They're considering renaming it the 'Bye-bye Bush.'

Sunday, December 21, 2008
10:22 Mecca time, 07:22 GMT

US to bolster force in Afghanistan

Mullen hopes the extra troops can be deployed in Afghanistan by the middle of next year

The US is planning to send between 20,000 and 30,000 additional troops to Afghanistan by next summer, Admiral Mike Mullen, the chairman of the US joint chiefs of staff, has said.

The planned deployment follows a request of the US commander in Afghanistan, General David McKiernan, for more than 20,000 extra US soldiers.

US troops are battling rising violence in Afghanistan, seven years after they first invaded the country to oust the Taliban from power.

"The troops that were asked for in joint discussions with General McKiernan is what we're going to need for the foreseeable future. So I don't see an increase any higher at this point than 20 to 30,000," Mullen said.

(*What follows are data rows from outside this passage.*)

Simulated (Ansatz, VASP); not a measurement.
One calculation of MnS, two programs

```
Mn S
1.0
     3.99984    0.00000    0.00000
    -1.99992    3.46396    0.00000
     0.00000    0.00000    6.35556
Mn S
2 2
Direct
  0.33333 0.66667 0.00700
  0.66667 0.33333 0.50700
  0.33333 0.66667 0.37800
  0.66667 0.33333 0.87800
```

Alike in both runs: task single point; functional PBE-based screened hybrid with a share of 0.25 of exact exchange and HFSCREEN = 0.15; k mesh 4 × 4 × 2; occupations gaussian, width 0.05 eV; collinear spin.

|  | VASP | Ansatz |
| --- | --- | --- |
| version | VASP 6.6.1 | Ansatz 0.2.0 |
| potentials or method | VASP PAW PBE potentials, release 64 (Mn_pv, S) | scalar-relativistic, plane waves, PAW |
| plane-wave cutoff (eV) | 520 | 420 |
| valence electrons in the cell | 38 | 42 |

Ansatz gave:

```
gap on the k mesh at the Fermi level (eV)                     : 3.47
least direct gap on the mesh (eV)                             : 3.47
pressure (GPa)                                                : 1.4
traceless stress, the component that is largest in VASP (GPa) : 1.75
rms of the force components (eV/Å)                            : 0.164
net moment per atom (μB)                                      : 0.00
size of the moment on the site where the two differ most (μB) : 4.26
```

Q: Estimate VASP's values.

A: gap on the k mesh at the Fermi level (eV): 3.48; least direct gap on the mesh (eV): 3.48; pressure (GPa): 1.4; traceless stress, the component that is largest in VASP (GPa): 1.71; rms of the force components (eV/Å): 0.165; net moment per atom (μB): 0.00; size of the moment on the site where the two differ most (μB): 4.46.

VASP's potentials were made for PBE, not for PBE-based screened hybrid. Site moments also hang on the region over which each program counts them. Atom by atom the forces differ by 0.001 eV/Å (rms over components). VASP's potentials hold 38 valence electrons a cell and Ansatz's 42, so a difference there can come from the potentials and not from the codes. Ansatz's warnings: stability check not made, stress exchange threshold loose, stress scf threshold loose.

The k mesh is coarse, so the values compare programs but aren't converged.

Mullen said he hoped the extra troops - including four combat brigades, an aviation brigade and other support forces - could all be deployed by mid-2009.

"We're looking to get them here in the spring, but certainly by the beginning of summer at the latest," he said.

The build-up could nearly double the US military presence in Afghanistan, which currently stands at 31,000 soldiers.

Cautionary note

Mullen said he could not give the "exact number" of troops that would be sent, but said 20,000-30,000 represented "the window of the overall increase where we are right now".

But he cautioned against thinking that a massive influx of US forces would automatically bring peace to Afghanistan.

"It isn't going to make a difference after those troops get here, if we haven't made progress on the development side and on the government side," Mullen said.

Some 70,000 foreign troops are already in Afghanistan, fighting the Taliban with little success.

Colonel Jerry O'Hara, a US military spokesman in Afghanistan, said some troops could deploy in January.

"They will be intent on improving security, maintain what we have attained and to open doors for other developments and improvements to Afghan well-being," he said.

"When you have a security force that moves into an area and clears the insurgent force, you have to hold on to that area, in order to allow improvements to take place."

Zeina Khodr, Al Jazeera's correspondent in Kabul, said reports had emerged that 3,000 US forces will be sent in the January deployment.

"A US military spokesman told us that some of those forces will be deployed at the gates of Kabul, a reference to provinces surrounding the capital, Logar and Wardak," she said.

"There is a realisation that those provinces are vulnerable - it is the route that Taliban fighters use to get into the capital."

Bloodiest year

This year has been the bloodiest for international forces in Afghanistan since the Taliban fell, with nearly 290 soldiers killed.

About 1,000 Afghan troops and police, as well as more than 2,000 civilians, have also been killed in 2008.

George Bush, the outgoing US president, who made a surprise farewell visit to Afghanistan on Monday, acknowledged the difficulty of restoring peace to the country, warning that it would take time.

"This is going to be a long struggle. Ideological struggles take time," he said in Kabul.

But while the US prepares to send more troops to Afghanistan, some Afghans say that efforts should be directed towards boosting native security forces.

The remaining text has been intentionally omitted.